Why This Royal Wedding Means So Much to Mixed-Race Families Like Mine

Editor’s Note: Babble is a part of The Walt Disney Company.

Rachel Garlinghouse's three daughters sit watching the royal wedding on TV.
Image Source: Rachel Garlinghouse

It’s not every day you wake up at the crack of dawn to watch a televised wedding happening halfway across the world, but that’s exactly what my children and I did this morning. And we did it precisely because of the couple walking down the aisle.

I’ll be honest, I’m not a big celebrity-news kind of woman. With four kids at home, I hardly have time to shower and pee, much less keep up on celebrity gossip, shocking pregnancy announcements, or scandalous tweets. But as soon as Meghan Markle and Prince Harry announced their engagement, I was all in on the royal wedding — and my love for what it represents runs deep.

When I was growing up, I was transfixed by Disney princess movies. Sleeping Beauty was by far my favorite, but another mainstay was The Little Mermaid. I had the soundtrack memorized, and my little sister and I would spend hours in the pool every summer creating whirlpools like Ursula and rising above the waves like Ariel. Each time a new princess movie came out, we begged our parents to buy us the VHS tape so we could watch it on repeat, getting lost in the fairytale over and over.

Why are princesses so magical? Sure, some of it may have to do with the fact that living in a castle and wearing a tiara can seem pretty exciting, no matter what age you are. But I think it’s also because when we’re young, we can’t help but envision ourselves in that princess’ shoes. We can see ourselves dancing, fighting evil, slipping into that sparkly gown, and singing those famous songs. And we want nothing more than to one day find ourselves in a fairytale of our own.

When I became a mom 10 years ago, I fell head-over-heels for childhood all over again, and fully expected to introduce my own kids to the princesses I grew up with. But when I looked at the vast majority of royal ladies (both animated and real), I saw them in a new light. For the first time, I truly noticed their creamy, pale skin, flowing long hair, and blue or green eyes.

That is, until 2009, when Princess Tiana made her way to the big screen with The Princess and the Frog. Finally, the world had a black-haired, brown-eyed, brown-skinned princess with her own interesting storyline and beautiful dresses to boot. Like many parents with kids of color, I bought every Princess Tiana item I could find: shirts, toys, books, you name it. And of course, we got the DVD to play at home on repeat.

Even when my girls were as young as 2, they would point out others — animated or real — who looked like them.

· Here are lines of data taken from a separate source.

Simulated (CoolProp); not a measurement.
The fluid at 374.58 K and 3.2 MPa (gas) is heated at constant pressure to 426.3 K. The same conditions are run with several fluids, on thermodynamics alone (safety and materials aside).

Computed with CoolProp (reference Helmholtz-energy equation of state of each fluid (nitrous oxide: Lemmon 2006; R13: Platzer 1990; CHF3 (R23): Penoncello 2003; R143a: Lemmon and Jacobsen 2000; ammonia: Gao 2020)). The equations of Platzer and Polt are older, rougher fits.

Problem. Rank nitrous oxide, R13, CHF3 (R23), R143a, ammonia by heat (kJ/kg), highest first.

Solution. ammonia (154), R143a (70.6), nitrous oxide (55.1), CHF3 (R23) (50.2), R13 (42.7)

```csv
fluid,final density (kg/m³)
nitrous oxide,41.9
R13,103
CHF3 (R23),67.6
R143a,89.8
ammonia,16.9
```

“She has big hair like me,” my oldest would smile, seeing a fellow store shopper who had an afro hairstyle.

“She’s brown!” my middle would pipe up cheerfully.

Wanting to feel like you belong is simply human nature. And my children, just like every human on this earth, want that, too. They want to see themselves reflected in positions of power and greatness — whether that’s on TV, in the Oval office, or on the royal throne.

I know that technically, Meghan Markle won’t actually become a princess on her wedding day (the Palace has already announced she’ll be known as the Duchess of Sussex), but honestly, we don’t care. Watching a bi-racial American woman marry a white British prince is a pretty big deal in my home. Their interracial and cross-cultural relationship mirrors our own multiracial family, and their union nudges society just a little bit closer to realizing that love is love.

While we dined on tea and scones this morning (oh yes, we did!), we also watched on the edge of our seats as Meghan walked down the aisle toward Harry, who gazed at her adoringly. Our ears perked up when The Kingdom Choir sang its moving rendition of “Stand By Me” and cellist Sheku Kanneh-Mason strummed along. We saw famous faces throughout the church — faces that looked like ours! — including Serena Williams and Oprah Winfrey. And when the royal couple kissed on the front steps of St. George’s Chapel, before a crowd of thousands and millions more on TV, we couldn’t peel our eyes away.

Rachel Garlinghouse's young daughter watches the royal wedding while eating a scone and drinking milk from a tea cup.
Image Source: Rachel Garlinghouse

But one of the most captivating moments came as the Bishop Michael Bruce Curry, who was invited to speak by Markle herself, delivered an impassioned sermon that encouraged attendees to “Love God, love your neighbors, and while you’re at it, love yourself.” Curry also quoted Dr. Martin Luther King when he said, “We must discover the power of love, the power, the redemptive power of love. And when we discover that we will be able to make of this old world a new world.”

For my kids, it truly was just as spectacular as watching a brand-new princess movie for the very first time.

Watching the enamored gazes on my four children’s faces, I felt a sense of gratitude and joy all at once. Because we weren’t just watching an incredible moment in history play out on our TV. This wedding wasn’t just another “tale as old as time.” It was a glimpse into a hopeful future where diversity is not just normalized, but celebrated.

And that’s a future I can’t wait for my children to have.